Our choice of design acknowledges that for participants, the decision to self-promote and donate may be interdependent. Delinking this interdependence via a sequential design (where a participant makes the donation decision first followed by a self-promotion decision) can pose constraints in terms of what information the participant has about self-promotion (the second decision) when the donation decision (the first decision) is being made. Making the donation and self-promotion decisions simultaneous ensures that no such informational constraints are imposed on the donation decision. As a robustness exercise, in Section 4.3 and Appendix A3, we discuss and test an alternative version of the design where the details of the self-promotion message are disclosed after the donation decision is made.

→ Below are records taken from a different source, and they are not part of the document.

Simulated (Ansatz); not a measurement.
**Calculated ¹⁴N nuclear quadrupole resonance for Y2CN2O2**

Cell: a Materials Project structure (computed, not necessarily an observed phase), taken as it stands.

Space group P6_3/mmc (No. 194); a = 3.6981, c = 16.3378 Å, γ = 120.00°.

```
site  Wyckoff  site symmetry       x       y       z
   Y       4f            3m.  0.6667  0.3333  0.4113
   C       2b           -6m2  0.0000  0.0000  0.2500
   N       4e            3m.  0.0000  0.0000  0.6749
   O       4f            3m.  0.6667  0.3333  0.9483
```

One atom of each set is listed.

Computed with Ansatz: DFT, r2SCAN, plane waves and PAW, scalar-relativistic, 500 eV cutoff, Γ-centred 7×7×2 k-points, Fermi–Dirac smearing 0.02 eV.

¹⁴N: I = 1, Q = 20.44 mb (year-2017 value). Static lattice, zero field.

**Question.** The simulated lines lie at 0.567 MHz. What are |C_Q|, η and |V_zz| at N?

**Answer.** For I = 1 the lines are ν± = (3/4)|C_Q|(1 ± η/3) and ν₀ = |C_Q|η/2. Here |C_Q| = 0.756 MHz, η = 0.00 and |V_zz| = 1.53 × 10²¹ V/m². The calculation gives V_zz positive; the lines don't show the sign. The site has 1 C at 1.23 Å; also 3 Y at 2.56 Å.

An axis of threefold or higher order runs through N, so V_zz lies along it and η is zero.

It is important to highlight the key features of the design. First, our study is based on an experiment consisting of laboratory and field components. Since we want to have control over the intrinsic costs of self-promotion, we need to ensure that (i) the language of the messages is controlled and (ii) the recipients of the messages are individuals the participants know. Using Facebook (the field component) allows us to achieve these objectives in a non-artificial way.Footnote 5 Second, the communication of the donation matching in one of the self-promotion messages allows us to credibly vary the intrinsic cost of self-promotion across treatments (mechanism discussed in detail in Section 2.2.). Third, given the possibility of donation matching, it is important to provide participants with an avenue through which they can acquire matching without self-promoting. Not having such an option would lead to a confound between self-promotion choice and the effect of donation matching (stemming from efficiency concerns). We achieve this by allowing subjects to send a private message to receive a donation matching. Finally, the design focuses on behaviour in the prosocial domain – that is, subjects can self-promote their prosocial behaviour.
2.2. Treatments
In our BL treatment, participants are given the option to self-promote using a predesigned message that does not allow them to justify breaking the modesty norm. Any gender gap driven by modesty concerns in this treatment would represent an upper bound since the predesigned message used is quite boastful.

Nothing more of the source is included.